He may not be a red carpet regular, but Maverick, the Upstate's newest movie star, is getting plenty of attention in his Williamston pasture lately.

"We've had people driving by, stopping to look, making comments. There's a definite excitement around him," said Cheryl Baird, owner of Upstate Equestrian Center and Maverick's trainer.

Maverick, a 10-year-old award-winning Friesian owned by the Castellani family of Simpsonville, made his big-screen debut recently in the Clint Eastwood-led "Trouble with the Curve."

The film, centered on the fractured relationship between an aging Atlanta baseball scout (Eastwood) and his attorney daughter (Amy Adams), opens with a shot of the hulking Maverick galloping across a baseball field.

"The moment the film began, the sight of Maverick took our breath away," said owner Dr. Lisa Castellani. "You can hear him coming, his hoof beats mixed with racing heartbeats. His coat is shining, his every muscle is visible - it's unforgettable."

Baird said an Atlanta-based client mentioned to her last winter that Eastwood and his protege, director Robert Lorenz, were seeking a black horse for a movie to be filmed in Georgia.

After speaking with the movie's producers by phone, Baird created a video audition to demonstrate Maverick's abilities and grace in motion.

The Friesian's unrestrained movement and animation were a hit with the filmmakers, and Baird said she later learned that Eastwood himself had chosen Maverick for the opening scene.

Maverick's fellow Upstate Friesian Inne (INN-uh) was also chosen for shots that required a horse standing still. Inne, owned by Simpsonville resident Kim Davidson, is Maverick's half-brother.

Friesian horses originated in Holland and are known for their silky black coats, sweeping movements, docile temperaments and regal, feathered hooves. Castellani said Inne and Maverick, both with championships under their saddle straps, are standouts among their breed.

Castellani said the brothers were "naturals" for the film roles, and she was happy the Los Angeles film execs seemed to agree.
"We were told the producers got Hollywood-caliber horses in Maverick and Inne," she said. "High-dollar Friesians on an indie film's budget."

For the movie itself, Baird said she was nervous at first about her trainees' performances. Maverick was not in his familiar, enclosed space at the Upstate Equestrian Center. Instead he was asked to perform in the expanse of a grassy baseball field with a phalanx of onlookers and a set filled with expensive equipment.

Both Maverick and Inne made the trip to Dunwoody, Ga., for filming last spring. After a quick day of rehearsals, Baird said the production team felt confident in each horse's skills, most notably Maverick's ability to run at a full gallop and stop on a dime just off camera.

"It was intimidating," said Baird. "Here was Robert Lorenz, the director and a close friend of Clint Eastwood's, looking me straight in the eyes asking, 'Can he do this?' I knew we didn't have much time. I said, 'I sure hope so!'"
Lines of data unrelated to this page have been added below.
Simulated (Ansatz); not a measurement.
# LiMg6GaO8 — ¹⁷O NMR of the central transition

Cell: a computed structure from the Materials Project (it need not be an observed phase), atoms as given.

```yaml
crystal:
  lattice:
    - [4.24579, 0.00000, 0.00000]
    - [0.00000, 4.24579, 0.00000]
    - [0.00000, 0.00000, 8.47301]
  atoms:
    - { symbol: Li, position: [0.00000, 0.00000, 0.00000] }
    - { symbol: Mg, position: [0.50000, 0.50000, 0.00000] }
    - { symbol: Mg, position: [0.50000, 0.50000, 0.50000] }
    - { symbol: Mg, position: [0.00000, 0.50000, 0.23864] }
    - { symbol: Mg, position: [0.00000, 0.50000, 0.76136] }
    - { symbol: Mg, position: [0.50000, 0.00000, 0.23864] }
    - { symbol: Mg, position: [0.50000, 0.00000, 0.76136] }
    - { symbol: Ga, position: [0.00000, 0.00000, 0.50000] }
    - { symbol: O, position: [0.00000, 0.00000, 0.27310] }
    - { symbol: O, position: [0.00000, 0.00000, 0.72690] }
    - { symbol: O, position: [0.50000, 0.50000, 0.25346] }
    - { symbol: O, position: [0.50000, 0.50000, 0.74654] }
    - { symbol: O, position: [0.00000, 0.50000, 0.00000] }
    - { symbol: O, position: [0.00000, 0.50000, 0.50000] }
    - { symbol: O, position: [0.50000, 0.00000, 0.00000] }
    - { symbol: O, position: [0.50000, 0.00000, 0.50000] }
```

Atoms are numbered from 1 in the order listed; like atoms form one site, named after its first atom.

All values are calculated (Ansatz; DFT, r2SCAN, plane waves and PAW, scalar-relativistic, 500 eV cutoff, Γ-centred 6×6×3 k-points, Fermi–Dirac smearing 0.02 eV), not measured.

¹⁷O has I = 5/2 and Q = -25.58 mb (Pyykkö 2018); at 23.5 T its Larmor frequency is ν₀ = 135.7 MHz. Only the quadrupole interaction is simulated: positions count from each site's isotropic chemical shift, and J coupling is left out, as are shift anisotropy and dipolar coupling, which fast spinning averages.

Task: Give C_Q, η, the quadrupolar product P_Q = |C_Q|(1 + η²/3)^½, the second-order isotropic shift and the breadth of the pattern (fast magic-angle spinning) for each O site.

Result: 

Maverick, who Baird stressed has not been trick trained as many animal actors are, seemed wound up and raring to go after hours of waiting on set. When given the cue, Baird said he galloped across the field and skidded straight to her feet, just as the filmmakers had hoped.

The work Maverick did in those shots, running in a diagonal line from the furthest point of the field to the cameras, is featured in the film's opening dream sequence.

"I saw the fear on these large, burly men's faces as Maverick got closer and closer to their cameras," Baird said, "but his work that night was beautiful. He stopped just as they asked him to. Every run was perfect, all five."

Once their initial scenes were filmed, the horses returned home only to have Maverick called back a week later, Baird said.

This time, rather than facing a wall of nervous faces, she noticed that the Friesian had earned the crew's respect. He was on a first-name basis with the crew, who tucked his favorite peppermints in their pockets for him, and she said his presence lifted everyone's mood.

"The crew couldn't have been nicer. The second round of filming we knew without a doubt Maverick could perform, and so did they."

There was a perk, too, for the humans on the sets. "The catering spread was amazing," Baird said, "but otherwise we were surprised by how unglamorous a movie set is in real life, with lots of waiting around. But we couldn't have asked for a better experience during filming."

Castellani and Baird said they hope to see more of the horses - as well as Upstate Equestrian Center assistant Gamaliel Mora - when the film is released on DVD. There's lots of footage of the horses for DVD extras, Castellani said, including shots of Mora walking Inne. In the theatrical release, only Mora's white cowboy boots can be seen.

"For now, we hope moviegoers get a taste of the beauty these Friesians exude," said Castellani. "That would be enough for us, and for Maverick."

"And maybe a few more peppermints," said Baird.